TMX Global Analytics - Big Data and Machine Learning - The Next Frontier for Trading

Learn more about other key analytics for trade desks at our upcoming webinar

Introduction

Digital transformation has impacted how organizations across the globe conduct business, and artificial intelligence has been under a particular spotlight in recent years. McKinsey estimates that, in 2016, the total annual external investment in AI was between $8 billion to $12 billion, with ML accounting for close to 60% of that investment1. Meanwhile, the International Data Corporation (IDC) predicts that AI and ML spend will continue to experience double digit growth, from roughly $24 billion in 2018 to $77.6 billion by 20222.

The financial services sector has long been a leader in embracing and employing innovative technology solutions, with broker dealers and trading firms investing heavily in order management systems that automate greater portions of the trade lifecycle, including more powerful smart order routers and algorithmic offerings and, more recently, big data and analytics. Investment in these emerging technologies allows broker dealers to better serve their customers and trade more efficiently and effectively, while driving bottom line growth.
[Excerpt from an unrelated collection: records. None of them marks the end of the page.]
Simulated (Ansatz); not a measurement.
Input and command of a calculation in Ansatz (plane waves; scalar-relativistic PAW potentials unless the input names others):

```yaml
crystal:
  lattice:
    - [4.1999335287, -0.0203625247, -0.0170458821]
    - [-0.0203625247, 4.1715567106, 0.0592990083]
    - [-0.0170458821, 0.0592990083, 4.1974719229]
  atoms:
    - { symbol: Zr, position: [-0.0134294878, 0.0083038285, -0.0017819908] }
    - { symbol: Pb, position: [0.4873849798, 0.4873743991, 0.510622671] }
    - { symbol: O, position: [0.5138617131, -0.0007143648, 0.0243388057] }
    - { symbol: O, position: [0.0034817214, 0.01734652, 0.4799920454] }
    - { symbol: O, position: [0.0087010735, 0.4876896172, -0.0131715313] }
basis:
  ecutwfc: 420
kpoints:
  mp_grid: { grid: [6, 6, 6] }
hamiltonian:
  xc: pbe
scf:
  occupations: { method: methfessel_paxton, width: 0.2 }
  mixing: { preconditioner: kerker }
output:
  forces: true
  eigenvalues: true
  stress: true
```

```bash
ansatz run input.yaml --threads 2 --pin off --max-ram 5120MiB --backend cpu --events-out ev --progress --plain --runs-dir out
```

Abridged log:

Of course, with opportunities presented by these new and emerging technologies, there are also a number of obstacles to overcome. Many organizations have deeply embedded organizational assumptions around information security that make exploring these techniques more expensive and time consuming, and it is rare that firms generate sufficient executive-team sponsorship to invest over multiple years and take risks necessary to build meaningful organizational capabilities in these emerging areas. Finally, leading teams along a complex path of obstacles requires different skill sets at various times to deliver a meaningful result that an organization can leverage or commercialize effectively.

Executive summary

Advances in technology have dramatically reshaped the equity and derivatives trading landscape in Canada in the past 15 years and will continue to do so going forward. Tools powered by big data and advanced technology have typically been available only to deep-pocketed trading desks willing to make substantial investments. Now, thanks to the evolution of the cloud, new open source technologies, greater availability of talent, and improved data warehousing techniques & market data product offerings, leveraging big data and exploring machine learning for trading applications is becoming more available to a broader investment management and trading audience. Although the road to mass adoption of machine learning trading will not be without challenges, exploring these technologies is paramount to remaining competitive in a continuously evolving industry – whether you represent a trading desk, vendor or even a marketplace. This paper provides historical context against which these changes are taking place, explores some key possibilities of successful machine learning applications and outlines key challenges that companies should be considering before introducing machine learning into their trading or investment strategies.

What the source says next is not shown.